Why You Should Visit:
While incredible architecture is rather commonplace in Vienna, this majestic Roman-Gothic masterpiece is absolutely unmistakable and not to be missed.

Tip:
Be sure to make a loop around the structure as there are many interesting details still visible on the outside walls.

Opening Hours:
Mon-Sat: 6am-10pm; Sun: 7am-10pm
3
Church of the Teutonic Order (Deutschordenskirche)

3) Church of the Teutonic Order (Deutschordenskirche)

Tucked away in a side street not far from St. Stephen's Cathedral, this is a small, quirky and lesser visited church belonging to the Order of Teutonic Knights – one of the three main military-religious orders to emerge during the Crusades in the 12th century. The building never fell prey to the baroque frenzy that swept the city after the Counter-Reformation, so you can see it pretty much in its original form – a Gothic church decorated with the Order's numerous coats of arms.

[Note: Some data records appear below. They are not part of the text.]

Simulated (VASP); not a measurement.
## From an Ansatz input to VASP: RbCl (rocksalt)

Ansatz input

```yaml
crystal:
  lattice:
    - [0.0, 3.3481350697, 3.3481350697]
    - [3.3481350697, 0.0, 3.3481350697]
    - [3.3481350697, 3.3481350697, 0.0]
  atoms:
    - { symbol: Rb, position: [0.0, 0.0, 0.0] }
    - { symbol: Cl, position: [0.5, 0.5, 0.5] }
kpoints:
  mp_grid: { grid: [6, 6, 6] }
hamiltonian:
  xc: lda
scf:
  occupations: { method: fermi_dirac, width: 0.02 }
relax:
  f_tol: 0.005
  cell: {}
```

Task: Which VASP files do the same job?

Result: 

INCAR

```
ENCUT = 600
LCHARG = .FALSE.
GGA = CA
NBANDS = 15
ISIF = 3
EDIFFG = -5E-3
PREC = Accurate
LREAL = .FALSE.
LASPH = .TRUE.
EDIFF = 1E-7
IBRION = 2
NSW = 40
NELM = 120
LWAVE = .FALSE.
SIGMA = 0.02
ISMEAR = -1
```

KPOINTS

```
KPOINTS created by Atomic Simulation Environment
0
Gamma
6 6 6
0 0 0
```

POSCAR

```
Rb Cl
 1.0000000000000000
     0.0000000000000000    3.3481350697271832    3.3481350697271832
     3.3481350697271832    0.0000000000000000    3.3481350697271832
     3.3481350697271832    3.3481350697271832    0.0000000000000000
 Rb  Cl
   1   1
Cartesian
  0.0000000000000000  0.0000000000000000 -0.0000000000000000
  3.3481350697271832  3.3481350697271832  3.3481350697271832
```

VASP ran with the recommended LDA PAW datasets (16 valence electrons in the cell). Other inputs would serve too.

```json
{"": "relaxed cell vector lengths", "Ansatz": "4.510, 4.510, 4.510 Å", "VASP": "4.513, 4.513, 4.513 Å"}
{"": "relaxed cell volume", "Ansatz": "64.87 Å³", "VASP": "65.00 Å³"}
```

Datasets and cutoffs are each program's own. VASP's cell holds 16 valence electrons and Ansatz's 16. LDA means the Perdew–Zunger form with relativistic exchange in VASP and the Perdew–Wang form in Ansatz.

Enter through the arched gateway into the cobbled courtyard – a peaceful spot adorned with ivy and flower boxes, where Johannes Brahms spent the best part of 1863–65, though inevitably it's Mozart who gets a plaque for his brief sojourn here in the spring of 1781 (March 10th to May 2nd). Despite the span of only a few weeks, this was to be a crucial period for the then 25-year-old composer's future, who lived in Salzburg and was in the service of that city-state's ruler, Prince-Archbishop Count Colloredo. During a Vienna visit by the Archbishop and his retinue, Mozart had a row with him and resigned his commission, instead deciding to stay in Vienna where he worked his way up from an unemployed artist to a respected and prosperous pianist, composer and music teacher.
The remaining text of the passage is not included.